(2021-04-15) Taylor Spreadsheet Rantifesto
Dorian Taylor: Spreadsheet Rantifesto. The spreadsheet as the go-to data structure is so lamentable. In general, I never want data as it comes in a spreadsheet. I almost always want it as a graph, or at least a tree. Graphs and trees—at least ordered trees like XML or JSON—can embed tabular data, such as that found in a spreadsheet, but the same cannot be said for the other way around.
I almost always want to model one-to-many relationships, which spreadsheets straight-up can't do. I always want to define the data semantics—what the columns and rows unambiguously mean. Spreadsheets can't do this either.
Delimited text files—usually but not necessarily by commas—have emerged over the decades as the de facto way to exchange record-oriented data. This situation could be much worse, but it isn't especially good.
Headers
Nulls
Dates and times
enums
Mixed datatypes
I suppose you could say the spiritual successor to CSV is JSON
Honourable(?) mention goes to YAML, which is yet another markup language liability borderline-Turing-complete data serialization format.
Anything that originates as an actual spreadsheet
Actual spreadsheets import all the problems of CSV and have plenty of their own.

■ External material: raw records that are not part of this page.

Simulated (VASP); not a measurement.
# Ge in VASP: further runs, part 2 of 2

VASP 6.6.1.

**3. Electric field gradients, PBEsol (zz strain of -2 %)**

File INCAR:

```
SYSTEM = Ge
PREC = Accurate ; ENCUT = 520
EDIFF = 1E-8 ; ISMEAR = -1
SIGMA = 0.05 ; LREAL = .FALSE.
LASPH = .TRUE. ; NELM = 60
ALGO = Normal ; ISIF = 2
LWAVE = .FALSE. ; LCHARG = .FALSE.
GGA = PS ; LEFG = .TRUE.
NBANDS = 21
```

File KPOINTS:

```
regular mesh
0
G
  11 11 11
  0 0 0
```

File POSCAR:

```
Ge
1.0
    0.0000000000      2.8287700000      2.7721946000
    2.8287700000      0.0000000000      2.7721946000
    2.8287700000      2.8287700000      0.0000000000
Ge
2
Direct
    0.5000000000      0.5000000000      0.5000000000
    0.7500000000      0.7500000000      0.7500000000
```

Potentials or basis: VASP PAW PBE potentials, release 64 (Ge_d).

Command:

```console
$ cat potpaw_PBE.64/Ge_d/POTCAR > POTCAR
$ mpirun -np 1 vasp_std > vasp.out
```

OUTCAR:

I worked on a project last year where I interfaced with a teammate primarily through a spreadsheet. Being a site map, it shook out as a pseudo-hierarchy of about 200 entities
I want to underscore that I believe there is great value in being able to type in data with your fingers and move it around ad-hoc like a spreadsheet affords. I also believe that very same ad-hockery is what has limited the spreadsheet's functionality since it was invented over four decades ago
The original design was never meant to grow past the confines of an individual PC
How do you preserve this beefed-up, ad-hoc flexibility while adding the guardrails necessary to make the data more valuable to the larger ecosystem? I see two main challenges: data semantics and user interface.
Getting a modest quantity of data, by hand, into a persistent structure, that doesn't demand any up-front work on schema definition, and provides a rudimentary computational vocabulary, is what I believe to be the core strength of the spreadsheet.